Page MenuHomeFreeBSD

geom: Handle truncated I/O in g_*_data()
ClosedPublic

Authored by markj on Jul 23 2021, 10:04 PM.

Details

Summary

We have several helper routines for dispatching I/O to a provider. They
are used internally by the kernel and not by the data path. None of
them handle partial I/O, but in some rare cases this is possible. Note
in particular that g_io_check() silently truncates the request to fit
within the bounds of the provider.

Truncated reads can happen in the somewhat contrived scenario where a
file-backed memory disk is larger than the file itself. I/O to a
file-backed memory disk is treated similarly to I/O to a vnode: reads
past EOF return 0 bytes, and writes past EOF extend the file. Various
classes uses g_read_data() to look for their metadata blocks when
tasting, and assume that a successful read indicates that the supplied
buffer was filled with data by the provider. If a short read occurs,
this is not the case, and they end up tasting an uninitialized buffer.
So, change g_read_data() to check for this scenario, since I believe it
is always a bug to indicate success there.

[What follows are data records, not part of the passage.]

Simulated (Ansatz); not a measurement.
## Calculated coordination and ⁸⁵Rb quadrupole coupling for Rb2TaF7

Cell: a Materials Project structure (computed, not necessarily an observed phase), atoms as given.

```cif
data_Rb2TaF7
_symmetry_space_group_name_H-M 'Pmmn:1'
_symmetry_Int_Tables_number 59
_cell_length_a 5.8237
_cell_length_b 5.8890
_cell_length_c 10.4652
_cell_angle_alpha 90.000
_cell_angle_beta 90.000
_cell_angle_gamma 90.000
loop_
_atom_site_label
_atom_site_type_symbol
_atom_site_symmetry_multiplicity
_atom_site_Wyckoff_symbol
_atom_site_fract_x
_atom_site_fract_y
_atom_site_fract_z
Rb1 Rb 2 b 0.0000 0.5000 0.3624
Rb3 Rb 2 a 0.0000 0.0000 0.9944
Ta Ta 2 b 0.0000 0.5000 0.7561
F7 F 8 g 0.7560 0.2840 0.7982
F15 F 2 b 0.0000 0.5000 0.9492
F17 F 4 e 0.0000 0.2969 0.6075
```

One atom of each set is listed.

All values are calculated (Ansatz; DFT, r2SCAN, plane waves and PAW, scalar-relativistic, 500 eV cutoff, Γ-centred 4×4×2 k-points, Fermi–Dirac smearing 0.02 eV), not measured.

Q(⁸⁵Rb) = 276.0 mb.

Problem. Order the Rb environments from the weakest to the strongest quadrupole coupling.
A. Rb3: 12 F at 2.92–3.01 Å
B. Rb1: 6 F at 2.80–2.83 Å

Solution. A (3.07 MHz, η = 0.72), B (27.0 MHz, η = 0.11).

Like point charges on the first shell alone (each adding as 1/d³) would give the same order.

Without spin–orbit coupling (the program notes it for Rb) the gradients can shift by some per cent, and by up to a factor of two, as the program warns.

I modified g_write_data() and g_delete_data() accordingly, though I'm
not as certain about this. See also commits 8948179aba54, de66da73746f
and 9dcafe16d4e8. In particular, the change reverts commit 9dcafe16d4e8
since I believe it is redundant with this change.

Reported by: KMSAN (g_read_data() bug)
MFC after: 1 week

Test Plan

Regression test suite

Diff Detail

Repository
rG FreeBSD src repository
Lint
Lint Not Applicable
Unit
Tests Not Applicable

Event Timeline

markj added reviewers: sobomax, mav, imp, asomers, trasz, kib.

Generally, this is a quite unusual interface conventions. Typical unix approach is to tolerate short io and not make it error, instead having the caller to interpret and make the decision.

I think that the conversions of short io to EIO warrant a kernel message. This is a user misconfiguration if not the driver bug.

In D31293#704913, @kib wrote:

Generally, this is a quite unusual interface conventions. Typical unix approach is to tolerate short io and not make it error, instead having the caller to interpret and make the decision.

I'm sorry, I missed this comment.

In practice, block devices are expected to set BIO_ERROR when completing I/O with a non-zero residual. This assumption appears to be pervasive: for instance, bufdone() may call softdep_disk_write_complete(), which appears to assume that (bp->b_ioflags & BIO_ERROR) == 0 implies bp->b_resid == 0. Virtually all users of g_(read|write)_data() make this assumption as well. I think most of the usual reasons for permitting short I/O do not really apply at the block layer.

vnode-backed MDs violate this assumption in multiple ways:

  1. the example given in the description, where a BIO_READ can hit EOF
  2. mdstart_vnode() does not convert short I/O from VOP_READ and VOP_WRITE to errors, nor does it attempt to retry any residual request

So I suspect that the real solution may be to make vnode-backed MDs conform better to the kernel's expectations of block devices.

I hit this area of residual data handling in GEOM several times over the years. It would be good to formalize and make use of it somehow. But I never saw any reasonable use for it with any block device. It could possibly be used to specify how much data were read/written before some error occurred, but the problem is that in case of parallel execution, done by many classes bio_completed may not mean the first number of bytes of the request has completed, but SOME number of bytes. So it is pretty much useless from that perspective.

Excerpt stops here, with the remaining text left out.